After Krishna was sued, the salon tendered the lawsuit to its insurer, West Bend Mutual Insurance Co., asserting coverage under a business insurance policy. West Bend defended Krishna subject to a reservation of rights and filed a declaratory judgment action seeking a determination that it did not owe the salon a duty to defend. The trial court ruled against West Bend on summary judgment, holding that the insurer owed the salon a duty to defend. The appellate court affirmed, and on May 20, 2021, so did the Illinois Supreme Court. The high court’s decision is the first it has issued finding that a duty to defend against BIPA claims arises from a business insurance policy.
As is common, the policy at issue covered damages the insured became liable to pay “because of ‘bodily injury,’ ‘property damage,’ ‘personal injury’ or ‘advertising injury.’” The parties disputed whether coverage was provided for Krishna’s alleged violation of BIPA under the policy’s advertising or personal injury provisions and whether coverage was prohibited by a violation of statutes exclusion.
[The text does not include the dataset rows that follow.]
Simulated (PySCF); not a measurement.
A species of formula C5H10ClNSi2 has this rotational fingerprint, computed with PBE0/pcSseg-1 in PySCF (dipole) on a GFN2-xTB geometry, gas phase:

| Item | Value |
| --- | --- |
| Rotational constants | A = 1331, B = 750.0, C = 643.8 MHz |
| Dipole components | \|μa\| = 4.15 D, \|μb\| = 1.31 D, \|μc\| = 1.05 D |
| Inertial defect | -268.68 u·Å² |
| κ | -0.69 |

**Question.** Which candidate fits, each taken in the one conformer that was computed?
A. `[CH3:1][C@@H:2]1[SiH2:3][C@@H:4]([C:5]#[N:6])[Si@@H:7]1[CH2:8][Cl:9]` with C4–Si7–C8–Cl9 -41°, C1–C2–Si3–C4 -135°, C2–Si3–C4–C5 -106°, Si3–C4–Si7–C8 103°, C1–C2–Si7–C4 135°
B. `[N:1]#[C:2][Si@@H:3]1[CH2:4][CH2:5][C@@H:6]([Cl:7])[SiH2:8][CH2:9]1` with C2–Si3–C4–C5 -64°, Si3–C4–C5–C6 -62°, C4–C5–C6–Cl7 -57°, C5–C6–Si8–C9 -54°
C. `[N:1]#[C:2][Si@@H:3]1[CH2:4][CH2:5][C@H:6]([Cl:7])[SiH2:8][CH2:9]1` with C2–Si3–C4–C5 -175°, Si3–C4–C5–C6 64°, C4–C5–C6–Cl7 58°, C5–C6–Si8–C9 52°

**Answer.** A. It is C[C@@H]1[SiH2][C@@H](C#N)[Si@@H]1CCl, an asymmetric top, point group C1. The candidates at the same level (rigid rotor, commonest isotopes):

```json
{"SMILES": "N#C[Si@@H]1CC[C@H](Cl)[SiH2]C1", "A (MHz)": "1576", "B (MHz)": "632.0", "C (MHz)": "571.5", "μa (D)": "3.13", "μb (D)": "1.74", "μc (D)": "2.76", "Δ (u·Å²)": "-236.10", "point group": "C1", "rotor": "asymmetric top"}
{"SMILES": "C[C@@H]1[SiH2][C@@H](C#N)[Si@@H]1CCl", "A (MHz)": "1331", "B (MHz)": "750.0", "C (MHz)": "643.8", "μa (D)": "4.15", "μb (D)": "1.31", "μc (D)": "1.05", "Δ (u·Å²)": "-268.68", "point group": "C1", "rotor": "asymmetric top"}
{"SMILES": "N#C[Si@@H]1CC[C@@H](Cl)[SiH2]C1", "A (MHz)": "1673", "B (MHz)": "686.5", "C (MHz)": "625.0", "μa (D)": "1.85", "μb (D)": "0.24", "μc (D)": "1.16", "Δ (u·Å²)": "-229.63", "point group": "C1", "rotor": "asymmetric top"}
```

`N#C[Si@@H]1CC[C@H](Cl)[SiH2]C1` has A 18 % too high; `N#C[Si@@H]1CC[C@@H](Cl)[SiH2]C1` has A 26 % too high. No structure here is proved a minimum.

As is also common, a threshold requirement for both advertising injury and personal injury coverage under the policy was the “oral or written publication” of information that violates a “right of privacy.” The parties disputed the scope of the term “publication” as used in these definitions, with each party citing the same prior Illinois Supreme Court decision, Valley Forge Insurance Co. v. Swiderski Electronics, Inc., which addressed the coverage afforded to unsolicited facsimile advertisements, in support of its own interpretation of that policy term. According to West Bend, the Illinois Supreme Court interpreted the term “publication” to mean “communication to the public at large.” West Bend argued that the disclosure of fingerprints to a single party could not constitute “communication to the public at large,” and, therefore, the personal injury and advertising injury coverages were inapplicable to the BIPA class action claims brought against Krishna. Krishna argued that West Bend misinterpreted the decision, and the Illinois Supreme Court acknowledged that as an undefined policy term “publication” was to be interpreted according to an ordinary person’s understanding of dictionary definitions. Citing the appellate decision in Valley Forge and decisions of non-Illinois courts interpreting the term, Krishna argued that “publication” encompassed the communication of material, regardless of whether it is communicated to a third party, as well as wrongful disclosure to a third party.
Alternatively, West Bend argued that the policy’s violation of statutes exclusion barred coverage. That exclusion provides the policy will not cover injury “arising directly or indirectly out of any action or omission that violates or is alleged to violate” enumerated inapplicable statutes or “[a]ny statute, ordinance or regulation other than [the enumerated statutes] that prohibits or limits the sending, transmitting, communicating or distribution of material or information.” Krishna argued that the exclusion was inapplicable.
The trial court held that the policy covered Krishna’s disclosure of fingerprints based on the “plain, ordinary, and popular meaning” of the term “publication.” According to the court, in the Valley Forge decision disputed by the parties, the Illinois Supreme Court affirmed the appellate court’s decision, which interpreted the term “publication” and held that it did not require communication to a third party. On this basis, the court held that “publication” “simply means the dissemination of information.” The court then interpreted the violation of statutes exclusion and held that it only barred coverage for injury arising from statutes that were like those enumerated in the policy. Those statutes—the Telephone Consumer Protection Act of 1991 and the CAN-SPAM Act of 2003—“regulate methods of sending information.” The Illinois Privacy Act had a different purpose, stated in the statute itself, which was “regulating the collection, use, safeguarding, handling, storage, retention, and destruction of biometric identifiers and information.” The exclusion, therefore, was inapplicable to the BIPA, and West Bend had a duty to defend.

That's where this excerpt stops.